Germany has fallen out of favor with the Kremlin, which has ramped up pressure on German institutions in Russia. But while Chancellor Angela Merkel disapproves of President Vladimir Putin's authoritarian presidency, she has no desire to burn bridges with the country.

A number of years ago, Russian President Vladimir Putin instructed the counterintelligence department of Russia's main domestic security agency, the FSB, to scale back its activities regarding German offices and institutions. However, this remit no longer seems to apply, with Putin taking an increasingly combative stance toward Germany.

An ice age appears to be dawning within German-Russian relations in more ways than one. According to information obtained by SPIEGEL, last week the FSB pressured staff at the German embassy in Moscow to hand over information.

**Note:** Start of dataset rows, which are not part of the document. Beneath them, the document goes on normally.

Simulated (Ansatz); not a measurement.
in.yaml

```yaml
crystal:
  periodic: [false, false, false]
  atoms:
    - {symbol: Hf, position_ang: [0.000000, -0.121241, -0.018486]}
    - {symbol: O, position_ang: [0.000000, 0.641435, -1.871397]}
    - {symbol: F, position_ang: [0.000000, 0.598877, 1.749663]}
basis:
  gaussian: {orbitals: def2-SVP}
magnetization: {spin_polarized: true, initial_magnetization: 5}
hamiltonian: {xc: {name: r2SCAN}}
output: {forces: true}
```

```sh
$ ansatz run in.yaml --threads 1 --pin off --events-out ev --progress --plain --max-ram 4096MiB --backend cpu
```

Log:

Then, a delegation of Chancellor Angela Merkel's conservative Christian Democratic parliamentarians visiting Moscow last week met with one canceled appointment after another. The same week, a pro-Kremlin mass-circulation newspaper published pictures that supposedly showed the German Chancellor naked. Russian state television, meanwhile, compared the mandatory bank deposit levy in Cyprus, which Merkel backed, with the expropriation of Jews during the Nazi era.


A Frosty Visit


Further fanning the flames of simmering tensions, Alexei Pushkov, head of the foreign committee in the Russian parliament's lower house, the State Duma, accused Germany of playing down Hitler's invasion of the Soviet Union in the popular World War II miniseries "Our Mothers, Our Fathers" ("Unsere Mütter, unsere Väter"), that aired on German TV in late March, saying that it marked "a further attempt to rewrite history."


The word in Berlin is that relations with Moscow had already reached a low point when tax authorities confiscated computers in late March from the St. Petersburg offices of the Konrad Adenauer Foundation, a political think tank aligned with Merkel's Christian Democrats.


But even though Merkel has not hidden her disappointment at recent political and social developments in Russia, government insiders say that she has no desire to burn bridges either. Nonetheless, when German Chancellor hosted a two-and-a half hour dinner with Putin during his visit to the Hanover Trade Fair last week, the mood was reportedly quite frosty.